Copyright Australian Bureau of Statistics, 2001


EXPLANATORY NOTES


INTRODUCTION

1 This publication presents results in respect of the 1999-2000 financial year from a census of businesses engaged in the television broadcasting industry.


SCOPE

2 The collection was a census of all businesses classified to Class 9122, Television Services, of the 1993 edition of the Australian and New Zealand Standard Industrial Classification (ANZSIC). This class includes all businesses mainly engaged in television broadcasting, and includes commercial free-to-air broadcasters, public broadcasters and pay television broadcasters. For this collection, community television broadcasters were excluded.


COLLECTION METHODOLOGY

3 Most of the financial data (income, expenditure and assets and liabilities) obtained in this collection was sourced from the Australian Broadcasting Authority (ABA), while the employment and television production data were obtained directly from the television broadcasting businesses.
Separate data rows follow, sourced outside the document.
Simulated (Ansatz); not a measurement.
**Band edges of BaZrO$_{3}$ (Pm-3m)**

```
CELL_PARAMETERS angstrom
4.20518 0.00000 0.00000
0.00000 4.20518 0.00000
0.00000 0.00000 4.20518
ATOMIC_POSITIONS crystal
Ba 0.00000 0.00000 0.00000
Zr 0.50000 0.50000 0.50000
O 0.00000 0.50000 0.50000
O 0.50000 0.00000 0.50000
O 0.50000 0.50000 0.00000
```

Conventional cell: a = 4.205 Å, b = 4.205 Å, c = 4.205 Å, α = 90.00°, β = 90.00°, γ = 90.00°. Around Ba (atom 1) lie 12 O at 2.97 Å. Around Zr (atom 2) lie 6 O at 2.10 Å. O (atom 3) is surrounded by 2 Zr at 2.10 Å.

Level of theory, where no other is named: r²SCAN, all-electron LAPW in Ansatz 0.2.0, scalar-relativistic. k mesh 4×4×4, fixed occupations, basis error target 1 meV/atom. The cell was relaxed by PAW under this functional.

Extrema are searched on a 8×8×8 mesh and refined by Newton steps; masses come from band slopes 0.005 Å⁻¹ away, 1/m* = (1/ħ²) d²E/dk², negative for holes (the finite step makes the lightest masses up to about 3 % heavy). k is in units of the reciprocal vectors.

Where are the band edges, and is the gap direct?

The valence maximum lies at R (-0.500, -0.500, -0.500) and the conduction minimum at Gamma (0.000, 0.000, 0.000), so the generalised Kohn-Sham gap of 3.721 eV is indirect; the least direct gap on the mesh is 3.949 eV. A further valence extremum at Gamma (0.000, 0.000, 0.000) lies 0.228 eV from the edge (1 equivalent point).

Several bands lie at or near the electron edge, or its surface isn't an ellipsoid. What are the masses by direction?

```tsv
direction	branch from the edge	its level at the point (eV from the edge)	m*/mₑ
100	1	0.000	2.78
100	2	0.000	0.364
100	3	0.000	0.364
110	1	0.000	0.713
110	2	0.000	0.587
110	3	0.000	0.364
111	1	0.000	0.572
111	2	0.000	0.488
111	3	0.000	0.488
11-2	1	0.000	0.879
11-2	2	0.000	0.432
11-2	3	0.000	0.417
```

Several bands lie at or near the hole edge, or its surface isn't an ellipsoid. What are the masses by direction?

4 This collection methodology is different to the methodology used in the 1993-94 and 1996-97 television services industry collections, so care should be taken in comparing with historical data. In order to assist with historical comparisons, the 1996-97 statistics in table 1 have been revised using ABA data.


STATISTICAL UNIT

5 The unit for which employment and production statistics were reported in the census was the management unit. The management unit is the highest-level accounting unit within a business, having regard for industry homogeneity, for which accounts are maintained. In nearly all cases it coincides with the legal entity owning the business (i.e. company, partnership trust, sole operator, etc.). In the case of large diversified businesses, however, there may be more than one management unit, each coinciding with a 'division' or 'line of business'. A division or line of business is recognised where separate and comprehensive accounts are compiled for it.


STATE DATA

6 Data were collected from the Australia-wide operations of each business. Businesses which operated in more than one State or Territory were asked to provide a dissection of their employment by State and Territory while the ABA were able to provide income, expenditure and assets and liabilities data by State and Territory to enable State and Territory statistics to be compiled and comparisons undertaken.


REFERENCE PERIOD

7 Data contained in the tables of this publication relate to all businesses which operated in Australia at any time during the year ended 30 June 2000. Counts of businesses include only those businesses that were operating at 30 June 2000.


RELIABILITY OF DATA

8 Because the census does not have a sample component, the data are not subject to sampling variability. However, other inaccuracies collectively referred to as non-sampling error may affect the data. These non-sampling errors may arise from a number of sources, including:
  • deficiencies in the register of units from which the census was taken;
  • errors in the reporting of data by respondents;
  • errors in the capturing or processing of data;
  • estimation for missing or mis-reported data; and
  • definition and classification errors.

9 Every effort has been made to reduce non-sampling error to a minimum by careful design and testing of questionnaires, efficient operating procedures and systems, and appropriate methodology.


ACKNOWLEDGMENT

10 ABS publications draw extensively on information provided freely by individuals, businesses, governments and other organisations. Their continued cooperation is very much appreciated; without it, the wide range of statistics published by the ABS would not be available. The ABS would also like to acknowledge the assistance provided by the ABA, which enabled a significant reduction in the reporting burden placed on individual businesses. Information received by the ABS is treated in strict confidence as required by the Census and Statistics Act 1905.


RELATED PUBLICATIONS

11 This publication is one of a series to be issued in respect of 1999-2000 for a range of cultural services industries. Other publications in this series are:

Botanic Gardens, Australia 1999-2000 (cat. no. 8563.0) -issued April 2001
Motion Picture Exhibition, Australia,1999-2000 (cat. no. 8654.0) -issued May 2001
Video Hire Industry, Australia,1999-2000 (cat. no. 8562.0) -issued May 2001
Public Libraries, Australia, 1999-2000 (cat. no. 8561.0) -issued June 2001
Museums, Australia,1999-2000 (cat. no. 8560.0) -issued July 2001
Performing Arts, Australia,1999-2000 (cat. no. 8697.0)
Commercial Art Galleries, Australia, 1999-2000 (cat. no. 8651.0)
Film and Video Production and Distribution, Australia, 1999-2000 (cat. no. 8679.0)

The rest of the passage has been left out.